Convert the list keep into a set, since that will be checked frequently. Iterate over train, since you want to keep order and repeats. That makes set not an option. Even if it was, it wouldn't help, since the iteration would have to happen anyway:
keeps = set(keep)
train_keep = [k for k in train if k in keeps]
A lazier, and probably slower version would be something like
train_keep = filter(lambda x: x in keeps, train)
Neither of these options will give you a large speedup you'd probably be better off using numpy or pandas or some other library that implements the loops in C and stores numbers as something simpler than full-blown python objects. Here is a sample numpy solution:
train = np.array([...])
keep = np.array([...])
train_keep = train[np.isin(train, keep)]
This is likely an O(M * N) algorithm rather than O(M) set lookup, but if checking N elements in keep is faster than a nominally O(1) lookup, you win.
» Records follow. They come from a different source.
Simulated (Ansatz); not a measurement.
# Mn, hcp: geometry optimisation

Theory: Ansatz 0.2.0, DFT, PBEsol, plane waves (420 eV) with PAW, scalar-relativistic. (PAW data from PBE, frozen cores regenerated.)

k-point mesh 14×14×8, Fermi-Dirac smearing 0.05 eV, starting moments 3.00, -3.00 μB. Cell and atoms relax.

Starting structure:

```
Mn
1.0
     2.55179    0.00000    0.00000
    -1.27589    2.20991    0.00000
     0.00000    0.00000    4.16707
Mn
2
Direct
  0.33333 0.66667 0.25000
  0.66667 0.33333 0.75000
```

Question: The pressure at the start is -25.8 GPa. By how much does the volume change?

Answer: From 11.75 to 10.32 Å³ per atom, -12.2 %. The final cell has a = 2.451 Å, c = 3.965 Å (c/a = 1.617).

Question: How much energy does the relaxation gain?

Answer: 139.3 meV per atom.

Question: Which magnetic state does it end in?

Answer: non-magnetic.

You can get something closer to O(M log(N)) using sorted lookup:
train = np.array([...])
keep = np.array([...])
keep.sort()
ind = np.searchsorted(keep, train, side='left')
ind[ind == keep.size] -= 1
train_keep = train[keep[ind] == train]
A better alternative might be to append np.inf or a maximum out-of-bounds integer to the sorted keep array, so you don't have to distinguish missing from edge elements with extra at all. Something like np.max(train.max() + 1, keep.max()) would do:
train = np.array([...])
keep = np.array([... 99999])
keep.sort()
ind = np.searchsorted(keep, train, side='left')
train_keep = train[keep[ind] == train]
For random inputs with train.size = 10000 and keep.size = 10, the numpy method is ~10x faster on my laptop.